An integrated circuit (IC), sometimes called a chip or microchip, is a semiconductor wafer on which thousands or millions of tiny resistors, capacitors, and transistors are fabricated. Integrated circuits (ICs) are a keystone of modern electronics. They are the heart and brains of most circuits. An IC can function as an amplifier, oscillator, timer, counter, computer memory, or microprocessor. A particular IC is categorized as either linear (analog) or digital, depending on its intended application.
Linear ICs have continuously variable output (theoretically capable of attaining an infinite number of states) that depends on the input signal level. As the term implies, the output signal level is a linear function of the input signal level. Ideally, when the instantaneous output is graphed against the instantaneous input, the plot appears as a straight line. Linear ICs are used as audio-frequency (AF) and radio-frequency (RF) amplifiers. The operational amplifier(op amp) is a common device in these applications.
Digital ICs operate at only a few defined levels or states, rather than over a continuous range of signal amplitudes. These devices are used in computers, computer networks, modems, and frequency counters. The fundamental building blocks of digital ICs are logic gates, which work with binary data, that is, signals that have only two different states, called low (logic 0) and high (logic 1).
Depending on the way they are manufactured, integrated circuits can be divided into two groups: hybrid and monolithic. Hybrid circuits have been around longer.
The package is what encapsulates the integrated circuit die and splays it out into a device we can more easily connect to. Each outer connection on the die is connected via a tiny piece of gold wire to a pad or pin on the package. Pins are the silver, extruding terminals on an IC, which go on to connect to other parts of a circuit. These are of utmost importance to us, because they’re what will go on to connect to the rest of the components and wires in a circuit.
There are many different types of packages, each of which has unique dimensions, mounting-types, and/or pin-counts.
All ICs are polarized,and every pin is unique in terms of both location and function. This means the package has to have some way to convey which pin is which. Most ICs will use either a notch or a dot to indicate which pin is the first pin. (Sometimes both, sometimes one or the other.)
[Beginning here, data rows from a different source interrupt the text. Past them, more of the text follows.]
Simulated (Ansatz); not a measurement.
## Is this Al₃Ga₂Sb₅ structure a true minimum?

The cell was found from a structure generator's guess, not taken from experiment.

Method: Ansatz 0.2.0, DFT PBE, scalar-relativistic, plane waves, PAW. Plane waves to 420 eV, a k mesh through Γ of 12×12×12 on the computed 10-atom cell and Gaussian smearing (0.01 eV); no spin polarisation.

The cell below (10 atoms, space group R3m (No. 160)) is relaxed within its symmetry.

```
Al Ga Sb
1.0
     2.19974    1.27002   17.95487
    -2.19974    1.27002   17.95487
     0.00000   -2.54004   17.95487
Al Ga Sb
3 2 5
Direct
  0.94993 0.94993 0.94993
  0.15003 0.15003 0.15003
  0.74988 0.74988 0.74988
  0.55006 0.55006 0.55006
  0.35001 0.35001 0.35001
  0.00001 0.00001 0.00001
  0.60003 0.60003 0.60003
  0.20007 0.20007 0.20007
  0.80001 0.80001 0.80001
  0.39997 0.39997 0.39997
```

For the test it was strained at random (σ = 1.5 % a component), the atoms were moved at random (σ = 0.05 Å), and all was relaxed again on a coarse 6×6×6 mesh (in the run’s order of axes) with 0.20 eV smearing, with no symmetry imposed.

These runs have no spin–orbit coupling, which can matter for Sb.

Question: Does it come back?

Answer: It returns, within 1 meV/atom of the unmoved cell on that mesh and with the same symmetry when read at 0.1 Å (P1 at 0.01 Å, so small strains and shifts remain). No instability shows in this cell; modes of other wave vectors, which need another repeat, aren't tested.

One of the main distinguishing package type characteristics is the way they mount to a circuit board. All packages fall into one of two mounting types: through-hole (PTH) or surface-mount (SMD or SMT). Through-hole packages are generally bigger, and much easier to work with. They’re designed to be stuck through one side of a board and soldered to the other side.
Surface-mount packages range in size from small to minuscule. They are all designed to sit on one side of a circuit board and be soldered to the surface.
Logic Gates (7400 series), Timers (555, 556), Shift Registers (74HC164, 74HC595), Microcontrollers (PIC16F877A, ATmega328P), Microprocessors (8086, 80386, MC68030), FPGAs, Sensors(LM35, 5843), RTC (DS3231, DS1307), Etc.